A particularly brutal little tale from the Employment Appeal Tribunal this month about what happens when you are sacked for deceiving your employer, bring an Employment Tribunal claim and then lie to the ET too.
Mr G (not his real name, for reasons which will follow – his real name is Mr Roden, also for reasons which will follow) was dismissed by the BBC after allegations were made about an incident of indecency with young men in Glasgow in 2013. In the course of its investigation the BBC discovered that certain information G had given to it at the time of his recruitment was untrue. Though denying the Glasgow incident, information came to light of his involvement in an event in Cornwall of a not dissimilar nature in 2005. No doubt somewhat to its surprise, the Employment Tribunal was shown a photograph of Mr G on that occasion “simulating oral sex with a student dressed as a children’s television character in the presence of another dressed as a different character”. They may never look at the Teletubbies in the same way again. That incident had led to his summary dismissal from his job in Cornwall, but in his application to the BBC, Mr G had described the parting as being 5 months later than it was, and as by reason of “concern about potential bad publicity arising from allegations [denied by Mr G] made by two students”. Under cross-examination Mr G admitted that he had misled the BBC in that respect. He was dismissed as a result of that dishonesty and no specific finding was therefore made by the Beeb about the truth of the Glasgow allegations.
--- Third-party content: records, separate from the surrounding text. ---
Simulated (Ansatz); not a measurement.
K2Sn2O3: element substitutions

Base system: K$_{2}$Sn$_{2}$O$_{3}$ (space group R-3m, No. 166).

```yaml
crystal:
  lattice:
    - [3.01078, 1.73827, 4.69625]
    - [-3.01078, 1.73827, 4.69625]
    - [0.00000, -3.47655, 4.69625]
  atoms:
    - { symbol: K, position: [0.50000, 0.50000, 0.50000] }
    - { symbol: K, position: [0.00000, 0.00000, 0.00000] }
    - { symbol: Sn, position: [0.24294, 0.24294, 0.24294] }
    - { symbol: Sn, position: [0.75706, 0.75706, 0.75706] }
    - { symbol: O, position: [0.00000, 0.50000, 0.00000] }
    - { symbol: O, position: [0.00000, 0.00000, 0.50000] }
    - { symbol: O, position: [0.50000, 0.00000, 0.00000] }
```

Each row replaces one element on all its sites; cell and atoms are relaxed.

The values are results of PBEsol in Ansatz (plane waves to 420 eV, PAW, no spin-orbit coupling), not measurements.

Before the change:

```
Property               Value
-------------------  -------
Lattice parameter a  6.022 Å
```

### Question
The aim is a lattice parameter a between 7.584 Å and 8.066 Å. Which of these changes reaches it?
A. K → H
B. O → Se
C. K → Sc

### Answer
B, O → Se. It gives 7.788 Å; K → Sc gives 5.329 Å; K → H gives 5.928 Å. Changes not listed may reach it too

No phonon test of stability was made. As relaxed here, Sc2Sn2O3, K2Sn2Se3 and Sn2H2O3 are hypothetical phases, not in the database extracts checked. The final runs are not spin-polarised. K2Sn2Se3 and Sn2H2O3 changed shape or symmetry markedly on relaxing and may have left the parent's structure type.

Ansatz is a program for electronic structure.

Mr G claimed unfair dismissal and lost resoundingly, as one might rather expect. However, the key issue for us here is not the merits of his dismissal but of the Order made by the Employment Tribunal that Mr G’s identity should be anonymised throughout the hearing and permanently thereafter, so preventing the meaningful reporting of what was clearly a cracking story. The BBC appealed that Order to the EAT. There the Judge, clearly incensed and not entirely hiding it, was tasked with considering the balance between Mr G’s rights on the one hand and the established public interest in the transparency of judicial proceedings on the other.
Mr G’s case was that the publication of any identifying information about his Employment Tribunal proceedings would leave him unable to rebut a likely public assumption that the Glasgow allegations were true, even though neither the BBC nor the Employment Tribunal had made any finding of guilt in that respect. He feared “vigilante consequences” and the inevitably very damaging impact on his life of being seen as a sexual predator to young men. He gave the public no credit for any ability to distinguish in its reaction between unsupported press contention on the one hand and established fact on the other.
The EAT was unimpressed, noting in response that:-
(i) Mr G had lied to the BBC and then to the ET about his reasons for leaving the Cornwall job;
(ii) he had brought a claim to a public forum (the ET) knowing that to be the case;
(iii) he was not the victim of sexual misconduct but an active participant in it (allegedly in Glasgow and most certainly in Cornwall);
(iv) there was no evidence that the public would be unable to distinguish between an allegation of criminal conduct and a conviction or finding to that effect – indeed, in post-Operation Yewtree days, said the Judge, the public could be said to have become used to famous names being arrested and then acquitted or not proceeded against;
(v) the BBC was entitled to its public vindication, and to prevent Mr G’s identity being disclosed would also prevent it making clear in references or to other potentially interested parties that he had in fact been fairly dismissed for dishonesty.
And so the permanent anonymity Order was overturned. On the facts of Mr G’s case, all of this makes perfect sense. In the only just unwritten subtext of the Judge’s decision, Mr G deserved whatever he got. What would be unwise, however, is for employers to attach too much precedent value to this decision, especially in relation to (ii) above. Where genuine allegations of sexual misconduct are being made, it will not be open to the employer to contest an application for anonymity for the Claimant on the grounds that the employee brought it on him/herself by suing in the first place.
In addition, if it is the employer which seeks the restricted reporting order, it seems that the Employment Tribunal will not accept without clear evidence that public association with alleged conduct of that sort will lead to anything more than temporary embarrassment, to be effectively dispelled if untrue by a reported decision to that effect. Personally I think that this is harsh – 3.9m votes for UKIP show that some parts of the public will believe almost anything, and the reality is that news of the allegations will almost always attract more noise and coverage than a subsequent Tribunal “acquittal” – “Company Behaves Correctly Shock” just doesn’t sell newspapers.